Thursday, March 29, 2018

Nine days left

In nine days time, I will be able to say 'I have three kids at school'.



Until you have made the journey, no one can prepare you for how short your child's school years are. As childless people and even as parents of little ones, our point of reference is our own journey through school, and as we all know that took foreeeeeever! I started school in 1972 and left in 1985 and that felt like a lifetime. 1972 seems like the distant past, I can barely remember it, 1985 feels so recent to me, I can still remember how I felt walking out of my high school for the very last time. In those days there was no prom and no graduation, you simply finished that day's classes and walked home. How strange that would seem to today's children!

So how come it is over in a flash when you are the parent? The thing is, the first couple of years at primary school, when they are learning everything from scratch takes a reasonable amount of time, but from about p3 time speeds up. They don't really learn anything new, they just get better at what they've already learnt, so p4-p7 takes a much shorter time than p1-p3. People will tell you that when they go to high school, they are only just through the door when they are suddenly coming out the other end. s1-s6 feels somewhere between two and three years, in real terms. They have only just got there when they are suddenly narrowing down subjects for Nat5, only half way through that course when their Highers are chosen and no sooner do their s5 results come in than they are applying to uni, and if my kids are anything to go by, they are applying without the slightest idea of what they want to be!

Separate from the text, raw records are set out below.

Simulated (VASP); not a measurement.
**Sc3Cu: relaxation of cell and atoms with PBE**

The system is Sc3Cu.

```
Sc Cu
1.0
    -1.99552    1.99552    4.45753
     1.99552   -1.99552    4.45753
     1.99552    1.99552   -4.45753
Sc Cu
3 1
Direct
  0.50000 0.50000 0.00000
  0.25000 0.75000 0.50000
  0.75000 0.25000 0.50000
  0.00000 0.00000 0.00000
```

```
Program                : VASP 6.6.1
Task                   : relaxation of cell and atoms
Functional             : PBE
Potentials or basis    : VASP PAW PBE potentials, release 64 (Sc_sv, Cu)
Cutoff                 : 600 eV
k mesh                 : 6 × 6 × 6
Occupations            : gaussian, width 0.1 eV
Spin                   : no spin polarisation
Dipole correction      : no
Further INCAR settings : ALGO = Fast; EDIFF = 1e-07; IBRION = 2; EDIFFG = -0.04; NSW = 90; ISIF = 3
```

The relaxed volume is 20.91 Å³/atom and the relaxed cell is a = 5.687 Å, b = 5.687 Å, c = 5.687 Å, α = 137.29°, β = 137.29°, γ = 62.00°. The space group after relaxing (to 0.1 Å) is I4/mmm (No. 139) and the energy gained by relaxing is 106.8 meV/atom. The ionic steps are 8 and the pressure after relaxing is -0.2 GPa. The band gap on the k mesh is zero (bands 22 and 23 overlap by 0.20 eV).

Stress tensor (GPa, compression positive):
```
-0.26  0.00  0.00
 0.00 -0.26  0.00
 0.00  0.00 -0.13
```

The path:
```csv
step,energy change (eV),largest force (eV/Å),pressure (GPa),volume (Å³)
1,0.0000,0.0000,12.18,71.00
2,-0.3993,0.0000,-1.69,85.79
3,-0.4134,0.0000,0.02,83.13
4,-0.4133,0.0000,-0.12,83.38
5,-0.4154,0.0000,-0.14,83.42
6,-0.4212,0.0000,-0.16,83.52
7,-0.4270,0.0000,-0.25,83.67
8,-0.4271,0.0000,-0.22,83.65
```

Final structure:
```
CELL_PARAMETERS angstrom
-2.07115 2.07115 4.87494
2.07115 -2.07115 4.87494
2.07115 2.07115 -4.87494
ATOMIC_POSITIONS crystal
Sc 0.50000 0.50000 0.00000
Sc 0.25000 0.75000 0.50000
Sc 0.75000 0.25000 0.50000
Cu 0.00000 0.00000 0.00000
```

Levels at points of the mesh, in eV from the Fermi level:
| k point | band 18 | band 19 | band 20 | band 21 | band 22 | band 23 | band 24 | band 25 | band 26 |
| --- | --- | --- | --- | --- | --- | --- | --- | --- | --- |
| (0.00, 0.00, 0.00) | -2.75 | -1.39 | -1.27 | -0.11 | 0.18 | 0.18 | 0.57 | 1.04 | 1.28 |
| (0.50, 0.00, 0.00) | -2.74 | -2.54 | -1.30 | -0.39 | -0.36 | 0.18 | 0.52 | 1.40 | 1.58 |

Charlotte is currently sitting on four unconditional uni offers (and one still outstanding, but given it is the easiest course to get into, I can safely say she's sitting on five unconditional offers, realistically). So over the next four or five weeks she will need to decide whether her future lies in Glasgow or Edinburgh, in Law, in Economics, or in History (all three with languages). As her mum, I am not sure she is ready to make that decision, but I guess she probably feels more equipped to make it than I would give her credit for. She is no longer this little p1 girl on her first day in Kirkhill, but a young woman at the beginning of an exciting path.

She is planning to spend the summer in Madrid, where she will be working as an au pair to two little girls, the same age as her sisters. The pay is almost non-existent, but in terms of experience, it will open a world of opportunities to her and I can hardly wait to get her home an hear all about what she has done. In a way, it would be better if she could make her uni choice at the end of the summer, as I expect her stay in Spain may completely change her outlook on the future, just as my summer at Perugia uni in Italy did for me when I was 18.